According to Equation (9), the transduction factor $K_{ti}$ for each coil can be defined as follows:

$$K_{ti}=-\frac{N}{n}{\displaystyle \sum _{j=1}^n\frac{\partial {\varphi }_{ij}}{\partial x}}$$

(10)

which is a function of the change rate of the magnetic flux with respective to the displacement x. In this study, a finite element analysis software Comsol Multiphysics is utilized to compute the change rates of the magnetic flux of the six coils 1 to 6 when magnets C and B are oscillating through them. For the sake of simplicity, the influence of magnet A on coils 1 to 6 is ignored. The geometry of the model built in Comsol is shown in Figure 5a. It should be noted that each of the coils is modelled as n disks to represent the n layers and meshed individually. As shown in Figure 5b, $D_{coil}$ and $h_{coil}$ are the diameter and height of the coil, respectively, $d_g$ is the air gap between the end surfaces of magnet C and the coils 2, 5, and $d_s$ is the lateral distance between the bottom center of the coils 4 and 6 and the center of magnet D. All the values of the parameters of the coils and magnets used in the simulation are listed in

Table 1. Parameters of the coils.

Symbol	Name	Coils 1, 4	Coils 2, 5	Coils 3, 6
$D_{coil}$ (m)	Diameter of the coil	0.029	0.029	0.029
$h_{coil}$ (m)	Height of the coil	0.015	0.015	0.015
$\beta$ (degree)	Angle of the coil from the horizontal	−10	0	10
N	Turn number	245	245	245
$d_s$ (m)	Distance from the center of magnet D	−0.0353	0	0.0353
$d_g$ (m)	Air gap between magnet C and coils 2, 5	0.002	0.002	0.002

and

Table 2. Parameters of the magnets.

Symbol	Name	Magnet A & C	Magnet B	Magnet D
$D_{mag}$ (m)	Diameter of magnet	2.54 × 10−2	7.94 × 10−3	2.54 × 10−2
$l_A, l_C, l_B$, $l_D$ (m)	Hight of magnets	9.525 × 10−3	7.94 × 10−3	2.54 × 10−2
$B_r$ (T)	Residual flux density	1.44	1.28	1.28
	Material	N50	N42	N42

, respectively.

In the simulation, the number n of layers for each coil is set to 12, and magnets B and C oscillate from $x=-0.065$ m to $x=0.065$ m. In order to simulate the trajectory of magnets B and C, the displacement of the center of magnets B and C in the z-axis is modelled as $z\left(x\right)$ which can be derived from the trigonometric relationship in the triangle $O{R}_0{B}_0$ in Figure 2b, as follows:

$$z(x)=l-\sqrt{l^2-x^2},$$

(11)

and α is the angle of magnets B and C from the horizontal and is approximated as ${\sin }^{-1}\left(x/l\right)$, based on the triangle $O{R}_0{B}_0$.

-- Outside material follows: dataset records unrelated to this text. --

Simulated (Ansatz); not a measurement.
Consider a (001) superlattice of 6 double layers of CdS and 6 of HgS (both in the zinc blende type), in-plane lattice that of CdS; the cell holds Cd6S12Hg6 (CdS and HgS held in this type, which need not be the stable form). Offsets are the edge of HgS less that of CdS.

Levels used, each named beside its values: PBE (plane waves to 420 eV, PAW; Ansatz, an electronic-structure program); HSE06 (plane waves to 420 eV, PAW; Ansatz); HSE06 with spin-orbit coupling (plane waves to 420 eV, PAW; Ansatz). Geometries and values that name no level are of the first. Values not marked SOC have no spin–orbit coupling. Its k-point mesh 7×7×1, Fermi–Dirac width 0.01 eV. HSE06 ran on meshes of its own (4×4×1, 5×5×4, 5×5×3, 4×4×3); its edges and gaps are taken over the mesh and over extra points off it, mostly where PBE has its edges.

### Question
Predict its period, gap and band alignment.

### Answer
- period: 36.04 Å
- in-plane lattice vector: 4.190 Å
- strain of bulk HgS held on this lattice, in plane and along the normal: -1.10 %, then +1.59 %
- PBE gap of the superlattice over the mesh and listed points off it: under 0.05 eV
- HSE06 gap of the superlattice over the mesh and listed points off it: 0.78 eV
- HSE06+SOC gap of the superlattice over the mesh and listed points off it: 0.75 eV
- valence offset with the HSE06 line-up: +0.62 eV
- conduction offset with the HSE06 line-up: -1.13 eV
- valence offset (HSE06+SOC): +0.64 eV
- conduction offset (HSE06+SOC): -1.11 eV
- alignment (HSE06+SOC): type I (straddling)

Figure 6 shows the magnetic flux distributions when magnets B and C move from the farthest left position to the farthest right position. In particular, Figure 6a–c illustrate the situations when magnet C is concentric with coils 1, 2 and 3, respectively. During the simulation, the change rate of the magnetic flux through each layer of the coils with the different displacements is recorded.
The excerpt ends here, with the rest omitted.